There are three types of dictionary supported by XMLmind Spell Checker:
Compiled dictionaries (.cdi
), which are the main topic of this documentation, are a fast and memory-efficient representation of large word lists.
A Composite Dictionary allows to present a group of dictionaries as a single dictionary (more precisely the resulting dictionary is the union of all its components). For example a country variant like en-US
aggregates a big English common base with a smaller US-specific dictionary. This mechanism reduces memory and disk usage.
A Composite Dictionary appears as a simple text file beginning with the magic line "@multilink:
", followed by lines containing the URL of sub-dictionaries. URL are generally relative to the composite dictionary, but can also be absolute. Referenced dictionaries can in turn be Composite.

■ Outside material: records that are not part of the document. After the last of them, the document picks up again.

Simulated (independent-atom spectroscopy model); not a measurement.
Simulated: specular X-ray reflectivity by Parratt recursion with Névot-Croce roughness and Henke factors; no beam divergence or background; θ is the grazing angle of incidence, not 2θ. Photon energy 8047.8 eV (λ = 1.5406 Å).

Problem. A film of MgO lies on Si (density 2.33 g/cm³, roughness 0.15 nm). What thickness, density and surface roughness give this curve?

For example, this can be the 'default
' dictionary for en-US
(it refers to the common English dictionary en/base.cdi
).
@multilink: ../en/base.cdi spec.cdi
There are also plain text dictionaries, used for example for personal dictionaries. Their structure is very simple: one word per line. The default text encoding is UTF-8, but XMLmind dictionaries use ISO-8859-1.
Text dictionaries use much more memory than compiled dictionaries, and are reloaded each time they are selected (while compiled dictionaries are managed in a cache). Therefore the use of text dictionaries should be reduced to small amounts of words (a few hundreds at most).
Through the Composite Dictionaries mechanism explained above, it is possible to extend a dictionary in a simple way. For example, one can define a second dictionary named 'extended' beside the 'default' dictionary with this contents:
@multilink: default ?http://www.dictionaries.com/myextensions.cdi
Here we have an absolute (and imaginary) HTTP URL pointing to a compiled dictionary.
Notice the (optional) question mark preceding the URL: it is a protection against an access failure: if the read operation fails, no exception is raised and the dictionary loading proceeds as if the URL were absent.